Originally posted by uncle eric
There is a common misconception that small driver equals fast bass and large driver equals slow bass. You often hear reviewers talking about how fast a certain sub-woofer is. If you look at some subwoofer manuafacturers tech blurb they will also suggest the same.
The first thing to understand is that bass itself is not particularly fast. Virtually any woofer, even those with huge heavy high mass cones will reproduce bass frequencies with every ounce of speed present in that bass.
It is in fact nonsense to suggest that small mass woofer cones will give you "super fast bass".
If a driver can produce say 40Hz with low distortion , how fast the woofer starts is almost irrelevant (within reason of course). It only needs to accelerate fast enough to match the rise time of 40Hz at the fastest point along a 40Hz sine wave. If the woofer can do that, it is going as fast as it needs to in order to be as fast as fast can be at 40Hz. The woofer cone does not need to be able to accelerate at 20kHz velocities in order to produce instantaneous 40Hz energy and if you could build a woofer that "fast," 40Hz would sound exactly the same through a "slow" woofer.
Does this mean that there is no such thing as fast bass and slow bass? No. It exists, just not for the reasons and explanations you have been hearing for years, and certainly not for the attributions youve read in some magazines. There are reasons to use lighter, lower-mass woofer cones. They just happen to be different reasons than the ones you think you know.
Smaller woofers dont make faster bass, but they can reproduce higher frequencies than larger woofers can reproduce, and this can be all important when it comes to speaker design. You want your mid-range drivers and the woofer to integrate with spot on symmetry, with perfection and without any problematic interactions throughout their overlap zone.
This is the only reason why you might want smaller, lighter, "faster" woofer cones -- not because they lead to faster bass. Having said that, top quality high end monsters like the Velodynes are so well designed that they have very little problem in achieving this integration or overlap. That "overlap zone" is so incredibly critical to your perception of bass speed that there is little or no tolerance for error. This is a another reason why you should take your time in setting up. The null tolerance for integration error extends to phase, amplitude, frequency, and time. Introduce even slight variations between any part of the woofer and midrange (or panel) overlap zone and you get audible effects in the bass or midbass. This is where all of your perception of bass speed comes from.
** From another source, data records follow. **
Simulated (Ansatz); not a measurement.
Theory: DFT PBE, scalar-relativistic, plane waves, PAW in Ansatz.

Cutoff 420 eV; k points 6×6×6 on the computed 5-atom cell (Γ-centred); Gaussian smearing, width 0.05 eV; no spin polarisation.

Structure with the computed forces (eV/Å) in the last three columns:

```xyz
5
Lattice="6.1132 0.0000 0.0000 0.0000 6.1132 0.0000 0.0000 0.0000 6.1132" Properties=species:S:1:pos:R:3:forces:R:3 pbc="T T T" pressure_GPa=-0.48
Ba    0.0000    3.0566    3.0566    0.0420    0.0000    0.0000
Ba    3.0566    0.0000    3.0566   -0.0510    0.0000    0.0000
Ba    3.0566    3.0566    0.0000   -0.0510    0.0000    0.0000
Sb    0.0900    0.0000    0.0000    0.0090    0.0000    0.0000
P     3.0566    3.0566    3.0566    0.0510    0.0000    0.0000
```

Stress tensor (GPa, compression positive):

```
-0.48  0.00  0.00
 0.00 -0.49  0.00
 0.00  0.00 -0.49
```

In fact, bass speed is virtually 100% a function of how ideally the midrange and woofer are integrated. Bass linearity is just one hugely important factor. Quality bass maestros like Velodyne often talk in terms of their meticulous Linear motion rather than speed for example. Often, you may see a flat frequency-response curve, but the speaker can still sound like it has lumpy bass response because of less-than-ideal phase (or other) relationships between the midrange driver and woofer. Phase can often change with frequency. The woofer and midrange drivers can actually veer off in different directions, phase-wise.
This is especially possible when you mix driver types like panels and dynamic drivers. (Dig up my Martin Logan review from a while back). But large dynamic drivers (woofers) operating at the top of their range and medium-sized dynamic drivers operating at the bottom of their range can often diverge significantly in their phase response. When phase (or other) errors happen, you get comb-filtering effects. This comb filtering results in the complex response of the loudspeaker (to music) being quite different than the response of the speaker when the input is something simple like the sine-wave sweep used to measure "frequency response."
To avoid comb-filtering effects that cause "beating" (reinforcement) and "cancellation" effects in the sound (both are usually partial effects), it is imperative for the phase, time domain, amplitude and frequency performance of the woofer and midrange driver to be "aligned." Get the midrange or woofer a little ahead of or behind the other driver, and comb filtering starts. You can do things to minimize it, but you cant stop it with certain combinations of driver and crossover.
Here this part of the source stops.